What about wearing all your clothes?    Check out this website, Jaktogo, for tips on how to wear all your clothes on your body when you fly.   Better hope the air-conditioning is working.  A more conservative version of this involves reversible clothing.   I suppose even the pants that zip off to become shorts and jackets that have sleeves that zip off to reveal a vest, reduce the amount of clothing required.

Will the day come when we pay our airfare by our body weight?  Wait, passengers from Samoa already enjoy that dubious pleasure.

Sunday, 12 February 2017

Disruptive Innovation

What do you think of disruptive innovation?    I suppose it depends if you are a consumer or established producer.   Wikipedia defines it thus:

disruptive innovation is an innovation that creates a new market and value network and eventually disrupts an existing market and value network, displacing established market leading firms, products and alliances. The term was defined and phenomenon analyzed by Clayton M. Christensen beginning in 1995.

The innovation can be considerable such as when automobiles replaced horse and carriage.   That was definitely disruptive for the makers of buggy wheels and other assorted accoutrements.   

Someone finds a way to do things better and at less cost and consumers flock to them.  It may not be exactly the same but it's close enough.    Other times, an industry creates a need or desire in many consumers  to spend a lot more.   The wedding industry comes to mind here.

One industry that seems to be overdue for disruption  is the floral industry.   Floral arrangements are very expensive and they don't last long.    There's the artistic element;  not everyone has the ability to arrange flowers in a pleasing way although Youtube videos go a long way to remedy that.   Spending a hundred dollars to send someone flowers seems to be the norm  in the medium price range from my recent perusal of the situation.

I thought of sending a modest floral arrangement to an elderly  relative who lives at at a modest distance.    I set a budget of fifty dollars and searched the websites of florists within a few kilometres of her home.   Amazon will delivery a vast array of products to my home (with free shipping)  if I spend $50.   A local on-line organic grocer, SPUD, will deliver various grocery and produce items  to my door (with free delivery) if I spend $40.    Florists haven't caught onto this trend it seems.   After considerable searching I found one business that promised free delivery but after spending too long inputting information and composing an on-line card when I got to the part about paying I found a $30 service charge was added to the cost.   Seriously?   Maybe they hope that I have by now invested enough time to feel committed to proceed.   Sorry, no.

I abandoned that version of my idea.   I'm going to purchase and mail a book.  I just finished one that I feel my relative will also enjoy.   Fortunately, there's a week to go which is another example of the benefits of foresight and planning in advance.   I estimate this will cost me around $25.   

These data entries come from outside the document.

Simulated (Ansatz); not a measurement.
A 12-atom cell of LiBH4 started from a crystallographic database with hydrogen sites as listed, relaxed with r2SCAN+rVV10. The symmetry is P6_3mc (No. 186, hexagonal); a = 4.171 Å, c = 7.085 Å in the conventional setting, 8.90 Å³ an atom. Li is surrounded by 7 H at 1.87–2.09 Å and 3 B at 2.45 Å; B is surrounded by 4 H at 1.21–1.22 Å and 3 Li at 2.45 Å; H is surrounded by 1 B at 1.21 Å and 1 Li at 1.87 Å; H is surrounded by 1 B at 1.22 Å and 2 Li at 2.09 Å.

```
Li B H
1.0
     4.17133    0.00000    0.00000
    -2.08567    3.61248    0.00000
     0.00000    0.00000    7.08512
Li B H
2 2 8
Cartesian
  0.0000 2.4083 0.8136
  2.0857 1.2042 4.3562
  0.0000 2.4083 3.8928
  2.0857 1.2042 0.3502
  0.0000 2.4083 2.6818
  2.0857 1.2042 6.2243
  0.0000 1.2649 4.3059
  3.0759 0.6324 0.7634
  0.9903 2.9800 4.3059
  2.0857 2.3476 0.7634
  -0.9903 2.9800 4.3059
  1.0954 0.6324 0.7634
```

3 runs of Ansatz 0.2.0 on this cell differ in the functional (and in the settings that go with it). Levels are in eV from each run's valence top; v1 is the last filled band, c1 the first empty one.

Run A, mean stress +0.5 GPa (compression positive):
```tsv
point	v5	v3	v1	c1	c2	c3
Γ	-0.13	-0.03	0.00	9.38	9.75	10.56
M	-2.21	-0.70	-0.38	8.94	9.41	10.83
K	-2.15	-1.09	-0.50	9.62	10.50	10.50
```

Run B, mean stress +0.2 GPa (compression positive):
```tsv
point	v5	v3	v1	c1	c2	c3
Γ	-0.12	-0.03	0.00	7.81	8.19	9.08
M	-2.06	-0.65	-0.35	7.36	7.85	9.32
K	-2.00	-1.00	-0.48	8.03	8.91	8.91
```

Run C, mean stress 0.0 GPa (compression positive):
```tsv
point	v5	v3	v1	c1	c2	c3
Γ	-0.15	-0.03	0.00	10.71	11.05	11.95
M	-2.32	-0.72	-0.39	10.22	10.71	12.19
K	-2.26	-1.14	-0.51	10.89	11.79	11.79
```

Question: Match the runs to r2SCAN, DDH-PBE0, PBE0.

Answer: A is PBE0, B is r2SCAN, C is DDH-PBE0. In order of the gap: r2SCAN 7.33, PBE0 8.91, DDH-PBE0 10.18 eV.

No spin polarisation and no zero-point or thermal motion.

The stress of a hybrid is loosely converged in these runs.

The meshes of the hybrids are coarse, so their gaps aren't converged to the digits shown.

It's also an example of Think outside the box, of definite benefit to frugal and sensible people.

Sunday, 5 February 2017

Banned List


Do you have a banned list?  This would be businesses/stores that have annoyed you sufficiently that you do not wish to patronize them again.   Privately you hope that this becomes a trend and the business achieves the fate they deserve--bankruptcy.   After you calm down you can take a more balanced view.   You are only responsible for yourself (and your family) and others can do as they please.

Small businesses can be prone to trading on their smallness or their small town vibe.   We should be forgiving because they don't have the scope, contacts, volume of a big box store.    Small shops/small store merchants and their staff can be so friendly.   I like that.  When I moved to a small town I had he goal of patronizing local businesses.   I was prepared to accept less selection and slightly higher prices to support local businesses that often support local activities.   But, I have to confess, it is difficult and in some cases I have given up.  

How many chances to do you give a business to deserve your trade?    Unless it is something heinous I would always given a business a second chance.   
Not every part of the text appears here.